Australia is home to more than just a couple of big things. The big country, it has been said, has a love of similarly oversized objects. The Big Potato is only one of a loosely related set of about 150 sculptures and large structures sprinkled across the country. Most of these, the Big Potato included, serve as some of the country’s top tourist traps and can be found along major roads and highways or between prominent travel destinations.
There’s not a whole lot of excitement in the sleepy town of Robertson, New South Wales, so the farmers, bored and restless one day, got together and decided that they should build a giant concrete potato. The idea was to showcase the main crop of the area and to bring in some tourist dollars by attracting visitors to the potato, which is modeled, more specifically, off of the North American Sebago.
The giant spud, which was built in 1977, measures about 10 meters long and four meters wide. Because it was designed and built with a hollow interior, visitors can actually go inside of the potato. In there, it has been spray painted to look like a mashed potato. There’s nothing else in there, though, even if the guys who dreamed up this big spud hoped it would eventually house a potato information center so that people from outside of Robertson could learn more about the Sebago.

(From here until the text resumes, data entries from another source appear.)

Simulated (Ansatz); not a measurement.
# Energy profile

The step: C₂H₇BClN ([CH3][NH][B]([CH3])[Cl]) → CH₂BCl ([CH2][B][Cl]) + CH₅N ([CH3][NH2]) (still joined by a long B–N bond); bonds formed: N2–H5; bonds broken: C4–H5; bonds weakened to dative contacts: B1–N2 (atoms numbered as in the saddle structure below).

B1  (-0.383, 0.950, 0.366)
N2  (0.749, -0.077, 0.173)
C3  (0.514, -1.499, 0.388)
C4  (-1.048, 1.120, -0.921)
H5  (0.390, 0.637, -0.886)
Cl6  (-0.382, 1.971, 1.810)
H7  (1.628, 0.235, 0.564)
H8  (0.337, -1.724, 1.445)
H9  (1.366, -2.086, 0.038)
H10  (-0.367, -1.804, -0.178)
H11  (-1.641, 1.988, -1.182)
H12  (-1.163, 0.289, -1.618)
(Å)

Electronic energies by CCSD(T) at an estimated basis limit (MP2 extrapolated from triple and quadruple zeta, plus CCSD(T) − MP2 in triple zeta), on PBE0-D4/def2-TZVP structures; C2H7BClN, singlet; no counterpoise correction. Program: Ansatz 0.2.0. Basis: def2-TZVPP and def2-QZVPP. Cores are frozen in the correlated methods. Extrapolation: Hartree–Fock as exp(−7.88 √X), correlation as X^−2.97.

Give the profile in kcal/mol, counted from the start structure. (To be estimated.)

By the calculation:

A small town in the Southern Highlands, Robertson has a population of just 1,206. It’s known for the fertile soil and high annual rainfall that makes growing spuds in this area ideal. It wasn’t always this way, though; Robertson was once known for the red cedar growing along the escarpment and for its cheese industry, the remnants of which still exist in the form of rundown cheese factories, some of which have been converted into cafes for the tourist trade. Aside from the Big Potato, other attractions in Robertson include the Robertson Pub, a popular drinking hole, and the Robertson Pie Shop to the east of town. The pie shop is well known as a local meeting place for road trippers, particularly those on motorcycles as it is at the top of the infamous Macquarie Pass, full of challenging hairpin bends, two roadside waterfalls, and remnants of the subtropical rainforest that attracted red cedar cutters early in the European settlement of the area. The historic Hotel Robertson, built-in 1924 as a luxury country club, and having a rather checkered history since can be seen in the background of the 1995 movie Babe which was filmed in the area.Robertson is located in Dharawal (Tharawal] country.